PHOTO: Holiday shoppers are expected to spend more than $600 billion this seasons, and AARP-Wisconsin has launched a new website to help them avoid some of the biggest scams: gift card fraud, fake charities and online shopping scams. Photo courtesy of Georgia Consumer Protection Office.
PHOTO: Holiday shoppers are expected to spend more than $600 billion this seasons, and AARP-Wisconsin has launched a new website to help them avoid some of the biggest scams: gift card fraud, fake charities and online shopping scams. Photo courtesy of Georgia Consumer Protection Office.
December 15, 2014

MADISON, Wis. – The holiday season is one of the busiest times of the year, and not just for shoppers.

Scammers also use people's generosity to find ways to take advantage of them, says Lisa Lamkins, federal issues advocacy director for AARP Wisconsin.

AARP has launched a new website to help keep consumers one step ahead of the con artists.

Lamkins says shoppers will spend more than $600 billion on gifts this year, and the scammers are well aware of it.

"They know that people are frenzied, they know that people are busy,” she points out. “They also know that people are in a giving mood and can tug on our heartstrings.

“And so, AARP wants to make sure that people aren't getting preyed on by those holiday scammers."

The website is aarp.org/holidayscams.

Lamkins says it offers tips on how to spot and avoid three of the biggest holiday scams – bogus shopping websites, gift card fraud and fake charities.

Lamkins stresses in some cases, older people are especially susceptible to fraudulent sales or charitable pitches.

One of the biggest scams in Wisconsin right now is an unsolicited email that offers a personal letter from Santa to a child for $19.95.

Lamkins says the scammers take the money and never send the letter. And she says there's another version of the same scam that's free.

"But it asks you for tons of personal information, and that can be used for identity theft or sold to spammers,” she points out. “So, I know people are anxious to get that awesome letter from Santa, but you might be better off coming up with it in a different way, and not responding to an unsolicited email offering a free letter from Santa."

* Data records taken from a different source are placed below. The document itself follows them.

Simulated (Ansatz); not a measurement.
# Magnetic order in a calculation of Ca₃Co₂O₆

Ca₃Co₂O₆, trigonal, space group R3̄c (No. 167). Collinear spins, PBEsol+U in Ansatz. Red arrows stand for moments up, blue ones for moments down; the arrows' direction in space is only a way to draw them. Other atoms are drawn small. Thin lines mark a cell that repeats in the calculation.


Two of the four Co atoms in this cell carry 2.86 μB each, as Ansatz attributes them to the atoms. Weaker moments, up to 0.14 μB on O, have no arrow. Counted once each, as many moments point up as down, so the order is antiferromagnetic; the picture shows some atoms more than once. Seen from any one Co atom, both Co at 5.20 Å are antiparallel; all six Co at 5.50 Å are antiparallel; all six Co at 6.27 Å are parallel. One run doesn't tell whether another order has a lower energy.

Another relatively new scam, according to Lamkins, involves gift cards. She says 80 percent of holiday shoppers will buy a gift card for someone.

"What we've found though is that thieves copy down the card number and sometimes, they'll even scratch the security code off the back,” she explains. “By the time you purchase it and give it away, the funds have already been used and so, someone is left with a gift card that doesn't have any money on it. So, look very closely at the gift cards that you are purchasing."

On the aarp.org/holidayscams website, you'll find a holiday scam resource guide and a hotline to call if you've been victimized by a fraud.